PETE COORS: NO BUSH IRAQ RESOLUTION WOULD PASS TODAY

-

“WE CAN SAY WEAPONS OF MASS DESTRUCTION, NO WEAPONS OF MASS Destruction,” Coors said. “Clearly we should be more worried today actually, about Iran and North Dakota than we are — that is, North Korea — than we are about Iraq, based on weapons of mass destruction”
This from a report covering a discussion between Tim Russert, Colorado State Attorney General Ken Salazar and Pete Coors on Meet the Press by T.R. Reid in the Washington Post today.
Coors, who has been one of the most stalwart anti-gay forces in the Republican Party while his company pumps a gushing amount of money into gay-themed causes and events for marketing purposes (and had employed Mary Cheney to help direct the effort), may have stumbled and tripped while getting through his sensible comment on the war resolution, but he got there.
I give him credit because very few Republicans have the willingness to say that the Iraq Resolution which Bush used to get us into war would not have passed if we had been smarter and better informed about the WMD issues and the consequences of this invasion and occupation.
Salazar, in contrast, doesn’t get it.
As reported by Reid, Salazar said he “would vote today for a resolution giving the president authority to act in Iraq. But Salazar criticized Bush’s management of the war.” This is typical ‘shades of gray’ dissembling by many in the Democratic Party who are afraid of being counted as real opponents to this war.
Mr. Salazar — Osama bin Laden and the 60-nation network of al Qaeda were the clear and present danger. What should have been next?
Pakistani proliferation was probably the second biggest threat to the country. I would argue that implementing a more systemic level strategy to move North Korea on an alternative course was third. Fourth, the problem of a missing but needed Palestinian state and assembling a new court of stakeholding regional powers stabilizing Israeli-Palestinin tensions would be next. Removing deployed troops in Saudi Arabia, Qatar, Kuwait and Djibouti to U.S. ships in the region should have been next. Fast-tracking a new relationship with Iran mixed with a reassessment of carrots and sticks should have also been high.
We have been so distracted by Saddam Hussein, who was not a threat of the order of these other problems, that we have created a climate where potential peer powers — Russia and China in particular — have moved to fill power voids in parts of the world we are neglecting. This is particularly evident in China’s charm offensive in Southeast Asia.
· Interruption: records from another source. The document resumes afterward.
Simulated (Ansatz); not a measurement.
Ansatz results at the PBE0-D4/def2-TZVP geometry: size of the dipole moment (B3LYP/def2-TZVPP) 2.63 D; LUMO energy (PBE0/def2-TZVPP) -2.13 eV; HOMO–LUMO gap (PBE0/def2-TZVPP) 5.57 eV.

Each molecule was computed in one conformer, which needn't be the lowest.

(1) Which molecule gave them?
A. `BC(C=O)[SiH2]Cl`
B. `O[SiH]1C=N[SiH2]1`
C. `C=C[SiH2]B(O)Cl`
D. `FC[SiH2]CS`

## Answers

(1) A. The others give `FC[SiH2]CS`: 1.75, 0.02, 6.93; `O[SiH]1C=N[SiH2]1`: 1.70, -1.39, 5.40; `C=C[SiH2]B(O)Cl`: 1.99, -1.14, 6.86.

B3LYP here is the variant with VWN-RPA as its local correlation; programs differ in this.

Listen — I want the Republicans to get knocked back in this election because I want the Republican Party to exile its fundamentalist wing before it gets more political control.
But when I hear this kind of discussion between Coors and Salazar, it’s frustrating.
On one hand, Coors is homophobic and countenances intolerance but seems to have a higher bar in mind when giving the President war powers. And Salazar who has laudable and important messages of tolerance and inclusion in domestic policy seems unable to say that this war was bad and that it undermined the mystique of American power. For many, these problems with the Iraq Resolution were obvious without hindsight.
Democrats don’t want to sound weak in matters of war and defense. However, I think that standing up for the right military objectives such as going after bin Laden while at the same time doing all that could be done to earn back the aspirations and affection of people in the Middle East and stifling the nascent connections between Islamic fundamentalism and Arab nationalism is a far stronger and more effective security strategy than what we got.
I’m sure I will hear from Salazar’s people today and have his comments clarified — but this war was wrong from the beginning; it was not just “Bush’s management of the war” that deserves condemnation.